Originally published June 2016
There is no shortage of red sauce Italian cuisine in the Graham Avenue section of Williamsburg. Lella Alimentari though, may be the only Italian spot in the neighborhood that makes you forget you’re in Brooklyn. The bustling grocery-café-piadineria is run by the delightfully, aggressively Italian husband-and-wife team of Massimiliano Nanni and Paola Citterio, who treat it as second home.
Italian staples like dried pasta, olive oil and canned tomatoes line the walls, while customers shout their orders over the sound of the espresso machine and a tall counter filled with baked goods and deli staples. Lella Alimentari is busiest in the mornings, when locals come in for strong coffee and maybe a sit-down breakfast of granola with fruit and yogurt or a frittata of the day (a bargain at $5 for a hefty slice). Lella is open all day to serve their specialty–piadine, an Italian flatbread, thin but dense with a doughy center and crisp outer layer.
Nanni and Citteria handmake the bread on-site and serve it both savory and sweet, filled with some combination of cured meats, roasted veggies, cheese or Nutella. We recommend the simple pomodoro, with roasted tomatoes and fresh mozzarella, for $8.50. On Sundays, Lella serves a proper brunch (but for now, no Bloody Marys or mimosas), with simple delights like heirloom tomatoes and burrata, a tuna or porchetta piadina, or poached eggs with cannellini beans, bacon and escarole–all for under $12.
Lella Alimentari is named for Nani’s mother Lella, who is reportedly something of a street food legend in their native Rimini, in Northern Italy. “She’s famous there,” Citterio said, while adding that most of the items sold in the grocery are those she has in her own home. Citterio credits the takeaway window for attracting locals on-the-go with dogs and strollers; they keep it open even in the winter months. The owners and staff have an easy, casual rapport with their loyal customers; and Nanni’s personality can barely fit in the cozy space. When a regular came in without her partner, Nanni joked that she had “finally” locked him in the basement. (He was on a business trip.)

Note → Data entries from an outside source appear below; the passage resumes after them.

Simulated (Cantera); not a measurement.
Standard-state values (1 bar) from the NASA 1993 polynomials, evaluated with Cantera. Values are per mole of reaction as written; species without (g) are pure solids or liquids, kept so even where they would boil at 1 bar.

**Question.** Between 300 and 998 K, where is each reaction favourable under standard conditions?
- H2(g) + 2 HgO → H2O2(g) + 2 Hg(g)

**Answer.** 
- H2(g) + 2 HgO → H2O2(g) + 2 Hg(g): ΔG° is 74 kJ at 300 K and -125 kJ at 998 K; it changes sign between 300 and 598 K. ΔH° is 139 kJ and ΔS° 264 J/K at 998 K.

The bright and extremely cozy space is has obviously been carefully curated, but there’s nothing intimidating about it. A vintage bubble-gum machine welcomes you at the front door. just beyond that, eye-catching snacks and sweets are displayed at just about the height of a child’s elbow. Art magazines are scattered across the long wooden community table. For a quieter meal or conversation over coffee, there are tall-backed booths with a view of the street, where no one will turn up their nose if you open a laptop.
Nanni has been in the New York City restaurant business for over two decades, having opened the lovely, rustic Piadina in the West Village 21 years ago. He is also an owner Saraghina in Bed-Stuy (one of our favorite pizza spots in the city), where he and Paola live with their two children, and is a partner in Bushwick’s Union Pizza Works. Citterio explained that the location for Lella Alimentari was chosen not for the neighborhood’s Italian presence but the proximity to their children’s school, P.S. 132, right across the street. In late afternoons, she said, the children will often join their parents at the store, entertaining the neighborhood creatives who avail themselves of the fast wi-fi and casual, easy vibe. Though the small space doesn’t offer much seating, no one is ever rushed or made to feel unwelcome.
Soon, Cittero said, Lella Alimentari will be extending its hours into the evening, once they have a license to serve wine and beer. It sounds like Williamsburg’s best-kept secret won’t be a secret for much longer.